The more we grow spiritually, the more we desire to please God; but how do we most effectively do that? The New Testament mentions a number of ways in which we should please God – that we cannot please him without faith (Hebrews 10:38), without “walking in the Spirit” (Romans 8:8), etc. But in his letter to the Colossians, the apostle Paul makes a statement that summarizes the many answers to that question (Colossians 1:9-12). Paul tells us he prayed that believers “… may live a life worthy of the Lord and please him in every way…” (vs. 10, emphasis added), and he then follows this thought by speaking of four specific ways that, taken together, please God in “every way.”

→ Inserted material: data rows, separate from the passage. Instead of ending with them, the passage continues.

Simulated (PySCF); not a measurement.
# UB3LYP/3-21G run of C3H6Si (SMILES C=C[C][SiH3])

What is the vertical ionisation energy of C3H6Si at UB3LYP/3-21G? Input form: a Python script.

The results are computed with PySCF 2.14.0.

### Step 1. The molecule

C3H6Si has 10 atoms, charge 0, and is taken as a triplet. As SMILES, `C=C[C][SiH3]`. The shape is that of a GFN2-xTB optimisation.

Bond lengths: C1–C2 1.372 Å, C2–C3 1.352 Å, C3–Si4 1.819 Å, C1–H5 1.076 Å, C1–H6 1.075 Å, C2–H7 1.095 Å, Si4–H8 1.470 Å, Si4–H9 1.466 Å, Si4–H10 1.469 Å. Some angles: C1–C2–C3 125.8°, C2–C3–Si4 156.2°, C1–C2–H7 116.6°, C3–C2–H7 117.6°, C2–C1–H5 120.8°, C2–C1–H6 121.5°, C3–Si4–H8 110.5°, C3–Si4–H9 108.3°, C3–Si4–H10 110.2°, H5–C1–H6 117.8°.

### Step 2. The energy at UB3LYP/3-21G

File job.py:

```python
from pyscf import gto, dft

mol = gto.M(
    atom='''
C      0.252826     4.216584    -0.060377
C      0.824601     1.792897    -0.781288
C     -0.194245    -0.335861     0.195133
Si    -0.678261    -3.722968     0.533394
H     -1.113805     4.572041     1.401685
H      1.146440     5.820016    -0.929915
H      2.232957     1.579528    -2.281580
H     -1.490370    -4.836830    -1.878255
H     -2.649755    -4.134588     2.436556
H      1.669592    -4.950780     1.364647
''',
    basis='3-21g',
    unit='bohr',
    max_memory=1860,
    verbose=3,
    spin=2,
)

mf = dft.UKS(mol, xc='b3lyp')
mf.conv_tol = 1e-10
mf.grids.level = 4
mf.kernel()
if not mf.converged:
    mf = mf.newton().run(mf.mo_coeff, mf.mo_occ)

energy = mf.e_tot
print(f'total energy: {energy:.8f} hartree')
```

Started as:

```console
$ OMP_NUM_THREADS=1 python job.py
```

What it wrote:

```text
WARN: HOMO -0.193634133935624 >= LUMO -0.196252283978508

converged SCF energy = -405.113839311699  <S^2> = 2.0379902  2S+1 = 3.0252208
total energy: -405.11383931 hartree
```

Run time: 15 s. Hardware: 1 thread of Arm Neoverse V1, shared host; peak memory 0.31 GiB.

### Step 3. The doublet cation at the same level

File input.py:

Paul’s statement is almost startling in both its reach and its simplicity. No other passage in the New Testament claims to tell us how to be completely pleasing to God, so we should look very closely at the characteristics the apostle tells us fulfill this goal. The four things are:
1. Bearing fruit in every good work (vs. 10). Paul makes it clear throughout his epistles that although good works do not save us, God expects us to produce good works as a result of being saved (Titus 3:8, 14, etc.). Throughout the New Testament the expression “good works” primarily refers to works done to help others (Hebrews 13:16, etc.), but it also includes our obedience to God (1 Thessalonians 4:1, Hebrews 13:20-21, etc.). We should also notice Paul’s stress in Colossians 1 is not that “some” good works will please God, but that we are urged to “every good work” – to as many good works as possible!
2. Growing in the knowledge of God (vs. 10). Paul next cites our ongoing growing in the knowledge of God and his ways as being central to our ability to please God. It is only as we come to know God that we can learn to properly love, fear, trust, and obey him (Psalm 147:11). Knowledge itself is of no use without application (1 Corinthians 13:1-2), but growing in knowledge can enable us to better grow in good works (2 Timothy 3:16-17).
The first two points Paul gives for how to please God correspond directly with the apostle Peter’s summary admonition that we should “…grow in the grace and knowledge of our Lord and Savior Jesus Christ” (2 Peter 3:18, emphasis added). Paul also stresses these same two characteristics elsewhere in his writing (Philippians 1:9), but in Colossians 1 he goes further to add two more points that we need in order to fully please God:
3. Being strengthened by God (vs. 11). This is not strength for its own sake, of course, rather “… that you may have great endurance and patience” (Colossians 1:11, Ephesians 3:16, etc.). Given what Paul says in this verse, there is no question that this strengthening is actually something God must do in us: “being strengthened with all power according to his glorious might,” yet we must make this possible by asking God’s help and trusting him in faith to supply his strength. In that sense, this characteristic includes the quality of faith itself, as the basis of our strength, endurance and patience (Hebrews 11:6).
4. Giving thanks to God (vs. 12). The final characteristic that Paul tells us is pleasing to God is deep gratitude on our part: “… giving joyful thanks to the Father, who has qualified you to share in the inheritance of his holy people in the kingdom of light.” In fact, thankfulness is a theme to which the apostle returns numerous times in this short epistle (Colossians 2:7; 3:15, 17; 4:2) – in this way reinforcing our understanding of its importance in God’s eyes.
So Paul’s four summary characteristics of believers who truly please God are not what many of us might guess. Humanly, we might suppose that never-failing obedience, great sacrifice, frequent or long periods of prayer, or any number of other things that relate to our own lives might be what please God. But Paul’s four characteristics do not focus on our lives – they are all primarily outward looking toward others and God himself.
Perhaps we should not be surprised that the things Paul says greatly please God are all expressions of our love for others and love for God. That is basic enough, but the four specific characteristics Paul enumerates are worthy of our careful staudy – if we truly want to please God, they are among the highest goals for which we can aim.
They are characteristics that Paul himself urged us to continually seek: “... we instructed you how to live in order to please God, as in fact you are living. Now we ask you and urge you in the Lord Jesus to do this more and more” (1 Thesallonians 1:4).